Possibly Despeniel, Paris, 1765;(1) [Frederic] Kalkbrenner (1785–1849),(2) sold Paris, 1835, for 5,500 francs to;(3) [Christianus Johannes Nieuwenhuys, Brussels and London, sold by 1836 to]; Joseph Barchard, London, by inheritance to;(4) Francis Barchard (d. 1856), Horsted Place, Uckfield, Sussex, by inheritance to his son; Elphinstone Barchard (1827– 1893), by inheritance to his greatnephew; (5) Francis Barchard (d. ca. 1932), Horsted Place, Uckfield, Sussex, by inheritance to his wife; Maud Barchard,(6) Horsted Place, Uckfield, Sussex (sale, London, Sotheby’s, 2 July 1958, lot 35, sold for £2,100 to); [Edward Speelman, Ltd., London, sold Nov. 1958 to]; [Kleinberger & Co., New York, sold 1959 to]; Mr. and Mrs. Edward William Carter, Los Angeles, given 2009 to; LACMA.
Footnotes
(1) According to Kleinberger. Michael Robinson says there is no evidence for this.
(2) The musician Frederic Wilhelm Michael Kalkbrenner also owned Jacob van Ruisdael’s Extensive Landscape with a Ruined Castle and a Village Church (private collection, New York), Slive 2001a, no. 56. An estate sale of Frederic Kalkbrenner’s collection of thirty old master paintings was held in Paris by Laneuville on 14 January 1850.
(3) According to M. Robinson 1990, vol. 1, p. 364, referring to Smith 1829–42. The sale is unrecorded.
(4) The entry for the painting in the 1958 sale catalogue incorrectly states that the painting was "From the Collection of Joseph Bernhard," rather than Joseph Barchard. According to an annotation made by Ellis K. Waterhouse on p. 16 of the Getty Research Institute’s copy of the 2 July 1958 sale, "Mainly bt. by Joseph Barchard, a client of Nieuwenhuys at the beginning of the 19th century. He bequeathed them to Francis Barchard, thence to Elphinstone Barchard, great uncle of [?] Francis Barchard whose widow is the vendor [Mrs. Maud Barchard]. (He died ca. 1932.)" It was apparently the elder Francis Barchard who lent the painting to the Royal Academy of Arts, London, in 1875. According to Mireur 1911–12 (2001), vol. 7, p. 312, in 1828 (sale not identifiable) J[oseph] Barchard sold another painting, Un calme, which had been in the sale of the duc de Choiseul in 1772 and described by Mireur, p. 311, as "Un calme. Vers la droite, un vaisseau navigue sous des oiles de misaine et de hune; une barque est a gauche et plus loin, au fond, on apercoit deux fregates, un sloop et quelques batiments. Bois (23.6 × 27.9)."

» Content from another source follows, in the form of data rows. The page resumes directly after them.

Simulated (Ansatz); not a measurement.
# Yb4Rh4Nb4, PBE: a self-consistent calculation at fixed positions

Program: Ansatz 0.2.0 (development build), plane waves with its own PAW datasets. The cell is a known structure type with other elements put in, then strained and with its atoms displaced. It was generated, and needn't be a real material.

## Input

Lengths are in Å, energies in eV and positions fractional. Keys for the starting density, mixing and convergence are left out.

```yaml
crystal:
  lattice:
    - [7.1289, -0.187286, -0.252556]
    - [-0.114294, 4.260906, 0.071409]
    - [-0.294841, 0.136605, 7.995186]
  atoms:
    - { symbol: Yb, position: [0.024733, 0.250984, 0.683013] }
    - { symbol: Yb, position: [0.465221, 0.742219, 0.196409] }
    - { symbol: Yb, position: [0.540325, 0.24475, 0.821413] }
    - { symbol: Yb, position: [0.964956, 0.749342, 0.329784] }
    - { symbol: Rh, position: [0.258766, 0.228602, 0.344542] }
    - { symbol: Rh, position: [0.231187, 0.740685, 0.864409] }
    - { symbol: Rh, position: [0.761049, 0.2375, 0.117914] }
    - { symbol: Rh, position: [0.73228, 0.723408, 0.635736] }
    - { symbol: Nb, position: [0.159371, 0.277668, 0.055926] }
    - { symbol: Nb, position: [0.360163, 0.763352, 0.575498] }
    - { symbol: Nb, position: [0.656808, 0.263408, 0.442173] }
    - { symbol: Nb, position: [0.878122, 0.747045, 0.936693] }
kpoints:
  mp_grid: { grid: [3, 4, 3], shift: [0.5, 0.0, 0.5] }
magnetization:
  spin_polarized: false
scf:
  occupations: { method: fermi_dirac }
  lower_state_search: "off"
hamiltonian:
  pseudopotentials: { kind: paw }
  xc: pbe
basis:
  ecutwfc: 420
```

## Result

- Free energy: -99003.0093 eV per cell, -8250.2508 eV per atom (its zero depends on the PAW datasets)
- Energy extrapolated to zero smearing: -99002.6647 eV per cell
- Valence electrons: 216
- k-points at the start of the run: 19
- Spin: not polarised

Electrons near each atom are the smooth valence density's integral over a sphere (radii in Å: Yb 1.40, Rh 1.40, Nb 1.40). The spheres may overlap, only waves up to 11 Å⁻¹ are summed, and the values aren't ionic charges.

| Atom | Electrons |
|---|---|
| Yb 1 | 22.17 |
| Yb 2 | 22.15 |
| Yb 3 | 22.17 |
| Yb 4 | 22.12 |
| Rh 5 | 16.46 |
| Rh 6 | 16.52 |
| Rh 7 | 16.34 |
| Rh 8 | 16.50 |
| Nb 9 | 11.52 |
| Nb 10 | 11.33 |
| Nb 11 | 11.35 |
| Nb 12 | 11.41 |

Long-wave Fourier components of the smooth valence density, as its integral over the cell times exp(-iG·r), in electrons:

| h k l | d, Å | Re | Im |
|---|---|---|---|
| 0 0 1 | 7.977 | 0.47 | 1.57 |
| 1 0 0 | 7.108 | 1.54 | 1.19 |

(5) The painting and property may have first passed to Elphinstone Barchard’s son Edmund Elphinstone Barchard (1874–1915), who died on the RMS Lusitania in 1915. Edmund was a British citizen who was living in Columbus, Ohio, with his wife at the time of his death.
(6) Her only son, Lt. Cmdr. Francis Barchard, died in action during World War II, 25 November 1941.